Child playing counting games
In a five-year study, cognitive scientists will use simple counting games and activities to accelerate disadvantaged youngsters’ grasp of number concepts – and then monitor the effect on scholastic achievement. Heather Wuebker / Social Sciences Communications

Meet Agustin. He’s a Garden Grove preschooler who likes to play soccer. His parents, who speak only Spanish, hope that when their son grows up, he’ll go to college – preferably at UC Irvine, since Agustin’s father has worked on the campus grounds crew for 14 years.

One positive sign is that Agustin is already learning the number concepts he’ll need in years to come, says Barbara Sarnecka, UCI assistant professor of cognitive sciences.

“Research has shown that children’s conceptual understanding of cardinal numbers when they enter kindergarten predicts a lot about their future math and overall school performance,” she says.

In a study funded by the National Institutes of Health and published in both the Journal of Experimental Child Psychology and Cognition, Sarnecka discovered that these number concepts are usually acquired by middle-class children like Agustin at age 2 or 3. But youngsters in low-income families, she found, generally don’t learn them until 5 or 6.

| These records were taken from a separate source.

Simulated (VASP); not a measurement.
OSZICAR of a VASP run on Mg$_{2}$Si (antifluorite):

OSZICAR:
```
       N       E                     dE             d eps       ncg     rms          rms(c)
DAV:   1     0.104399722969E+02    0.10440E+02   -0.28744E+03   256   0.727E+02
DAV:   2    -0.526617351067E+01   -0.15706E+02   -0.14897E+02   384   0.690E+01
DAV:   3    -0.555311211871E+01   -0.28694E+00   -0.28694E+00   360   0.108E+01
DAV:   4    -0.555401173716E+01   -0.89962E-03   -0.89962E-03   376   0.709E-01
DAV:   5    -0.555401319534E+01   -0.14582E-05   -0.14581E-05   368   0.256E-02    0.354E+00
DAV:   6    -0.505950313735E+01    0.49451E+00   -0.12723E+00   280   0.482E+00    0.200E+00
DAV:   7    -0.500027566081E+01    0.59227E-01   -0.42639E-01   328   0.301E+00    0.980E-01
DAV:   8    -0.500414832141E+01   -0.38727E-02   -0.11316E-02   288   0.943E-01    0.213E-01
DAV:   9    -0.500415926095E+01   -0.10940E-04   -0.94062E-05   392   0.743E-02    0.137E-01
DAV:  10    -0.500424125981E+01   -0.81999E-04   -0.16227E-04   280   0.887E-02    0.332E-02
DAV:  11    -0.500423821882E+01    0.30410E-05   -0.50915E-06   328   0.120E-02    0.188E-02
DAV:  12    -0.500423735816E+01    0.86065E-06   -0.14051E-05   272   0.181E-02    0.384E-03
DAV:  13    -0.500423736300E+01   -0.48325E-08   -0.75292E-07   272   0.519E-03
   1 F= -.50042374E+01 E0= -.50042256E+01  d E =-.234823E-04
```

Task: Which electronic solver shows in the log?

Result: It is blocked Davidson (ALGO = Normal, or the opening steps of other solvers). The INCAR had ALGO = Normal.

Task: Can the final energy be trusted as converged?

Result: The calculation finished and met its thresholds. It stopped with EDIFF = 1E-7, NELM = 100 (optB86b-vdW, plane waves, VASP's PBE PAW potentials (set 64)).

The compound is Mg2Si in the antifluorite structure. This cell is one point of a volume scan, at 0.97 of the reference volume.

Missing almost entirely from current research is how and when this happens among children from low-income, bilingual households. Sarnecka suspects that those facing the challenges of both limited resources and limited English may acquire key number concepts even later.

“There’s a lot of evidence that language development, which is tied to number-concept development in youngsters, differs between bilingual and monolingual children,” she says.

“We have a good idea about the kind of number-concept-development experiences that help middle-class kids like Agustin learn what they need to know before kindergarten. Children from low-income households are less likely to have those experiences, and this can create an academic disadvantage.”

Because math is a cumulative skill, Sarnecka explains, starting out behind makes it very hard to catch up. “In fact, most kids never do catch up,” she says. “Instead, they fall farther and farther behind as they get older.”

With a new $798,000 grant from the National Science Foundation, Sarnecka and her cognitive development lab assistants aim to close this gap.

Their five-year study, which began last July, first involves observation to better understand how number-concept and language learning occurs in children from different income and cultural backgrounds. The researchers will then use these findings to create bilingual games and activities that will help youngsters grasp number concepts sooner.

Study participants are now being recruited from Orange County Head Start sites, and their current language and number-concept skills will be assessed. Children selected for accelerated learning will spend one hour a week for four weeks reading counting books and playing number games with researchers, including Cristina Flores, Sarnecka’s bilingual lab manager.

The activities may seem simplistic – a spinner indicates whether to move one or two spaces on a game board, and the first to reach the end wins – but the study’s goal is substantial: improving the chances of future academic success for bilingual kids from low-income households.

At the end of the four-week period, participants will be reassessed to determine changes in number-concept and language skills compared with children in a control group, who’ll spend the same amount of time with researchers, reading books and playing games that don’t involve numbers.

Because the study is longitudinal, the youngsters will be monitored through age 6 – and potentially beyond – to see how the intervention affects future math achievement. If successful, says Flores, the effort could lead to the creation of formal preschool curricula supporting the early acquisition of number concepts.

“This type of applied research can really make a difference by giving kids the foundational knowledge they need, right from the start,” she says.